My Music

Discussion in 'iPod' started by XxCH3AT3RxX, Nov 26, 2007.

  1. XxCH3AT3RxX macrumors regular

    Joined:
    Nov 16, 2007
    #1
    Okay I do not know the right amount since I am not on my PC to see. But I have a little less than 200 songs and already 800MB of space or so is taken up. Remember give or take a bit since I am not looking at my computer. All my music is just regular length songs and all 192KBs - 220KBs. They are .MP3. I was wondering is that a lot of space already taken up with less than 200 songs? I do not have an iPod yet I am just setting up my iTunes with the music I want. So if this is too much space for so few of songs is there a more compressed format iPod reads or a way to convert this mass of songs all at once to a lower bitrate like 192KBs since I know a lot of songs are above that or mayber below 192KBs? I just do not want the quality getting poor. I ordered the iPod classic 80GB and I know that is a lot of space but I am just thinking for down the road. Thanks everyone. I couldn't get the right numbers since I am on my PS3 typing this on a keyboard, sorry.
     
  2. bokdol macrumors 6502a

    bokdol

    Joined:
    Jul 23, 2002
    Location:
    VA
    #2
    that seems about right.
    i have a play list with 123 songs and it come out to 695 MB.
    they rage from 190 to 320 bit rate.
     
  3. SXR macrumors 6502a

    SXR

    Joined:
    Nov 20, 2007
    Location:
    Netherlands
    #3
    I think thats ok , I have the same , there will fit around 400 - 500 songs on my 2GB iPod. So your fine there.
     
  4. XxCH3AT3RxX thread starter macrumors regular

    Joined:
    Nov 16, 2007
    #4
    Okay now that I am on my computer it is:

    162 Songs - 9.8 hours - 850.5MB

    That seems like a large amount of space for so few of songs, but as you guys say it might not be. And all these songs have album art since I got an iPod Classic on Xmas so that might be taking some space up too.
     
  5. Tom B. macrumors 65816

    Tom B.

    Joined:
    Mar 22, 2006
    Location:
    London
    #5
    Well 162 songs at 850.5MB means the songs are only an average of 5.25MB per song, which is normal. I don't think you have anything to worry about, especially with an 80GB iPod classic.
     
  6. ataboc macrumors 6502

    Joined:
    Nov 27, 2007
    Location:
    Ca
    #6
    yeah you don't have anything to worry about, 80 gigs is plenty!
    you've also got good bitrates. i don't like aac at 128kbs. i can def hear a difference between 128 and a quality Lame V0 rip. here's a guide from another forum:


    This tutorial is meant to teach people how to identify the settings used to encode MP3s. In particular, this is useful if you need to identify whether an album is V0, V1, V2, etc.

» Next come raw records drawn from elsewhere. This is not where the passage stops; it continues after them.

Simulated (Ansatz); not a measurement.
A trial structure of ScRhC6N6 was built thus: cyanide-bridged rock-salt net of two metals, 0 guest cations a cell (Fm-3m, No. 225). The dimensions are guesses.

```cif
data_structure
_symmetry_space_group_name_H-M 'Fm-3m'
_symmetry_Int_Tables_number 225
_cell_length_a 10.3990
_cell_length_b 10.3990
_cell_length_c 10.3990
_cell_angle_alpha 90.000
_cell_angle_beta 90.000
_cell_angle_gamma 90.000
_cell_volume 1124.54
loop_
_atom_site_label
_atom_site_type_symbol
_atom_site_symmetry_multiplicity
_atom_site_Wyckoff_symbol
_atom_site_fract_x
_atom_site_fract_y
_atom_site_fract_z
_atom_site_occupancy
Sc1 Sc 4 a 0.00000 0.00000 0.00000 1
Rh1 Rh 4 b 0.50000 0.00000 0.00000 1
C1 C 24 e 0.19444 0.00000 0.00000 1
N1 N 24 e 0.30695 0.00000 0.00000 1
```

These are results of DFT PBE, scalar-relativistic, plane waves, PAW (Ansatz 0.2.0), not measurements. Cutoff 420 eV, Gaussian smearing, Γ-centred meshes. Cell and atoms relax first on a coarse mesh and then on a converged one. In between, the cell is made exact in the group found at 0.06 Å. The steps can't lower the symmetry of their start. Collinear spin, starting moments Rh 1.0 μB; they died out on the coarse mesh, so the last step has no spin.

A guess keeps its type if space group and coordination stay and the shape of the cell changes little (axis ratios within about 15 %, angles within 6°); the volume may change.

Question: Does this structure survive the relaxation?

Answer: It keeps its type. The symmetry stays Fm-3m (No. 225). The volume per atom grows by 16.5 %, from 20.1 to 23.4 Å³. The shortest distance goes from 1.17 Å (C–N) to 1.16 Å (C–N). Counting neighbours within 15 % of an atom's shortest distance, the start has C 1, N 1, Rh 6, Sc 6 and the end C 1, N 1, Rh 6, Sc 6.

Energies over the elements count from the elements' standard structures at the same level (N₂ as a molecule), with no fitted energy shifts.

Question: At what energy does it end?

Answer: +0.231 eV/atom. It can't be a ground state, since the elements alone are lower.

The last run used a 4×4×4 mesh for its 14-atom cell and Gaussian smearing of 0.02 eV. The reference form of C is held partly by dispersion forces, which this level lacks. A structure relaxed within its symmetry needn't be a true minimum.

    The first step is to download Dnuos. The GUI version for OS X is not yet ready, so I'll show you how to use the command line interface. I'm using the latest version as of this posting, 0.94, which is available here.

    Unarchive the .tar.bz2 file into a folder. I will assume that the folder is called dnous-0.94 and that it is located on your desktop. If you can't handle this much, message me and I'll try to help you out.

    Open terminal. Type "which python" and press enter. If it returns a path (for example, "/usr/bin/python"), then you're good. If instead it returns something like "no python in /usr/local/bin /bin /sbin /usr/bin" then you need to install python to get this to work. Try searching Google for how to do this or install the Developer's Tools off of your Mac OS X Installation CDs.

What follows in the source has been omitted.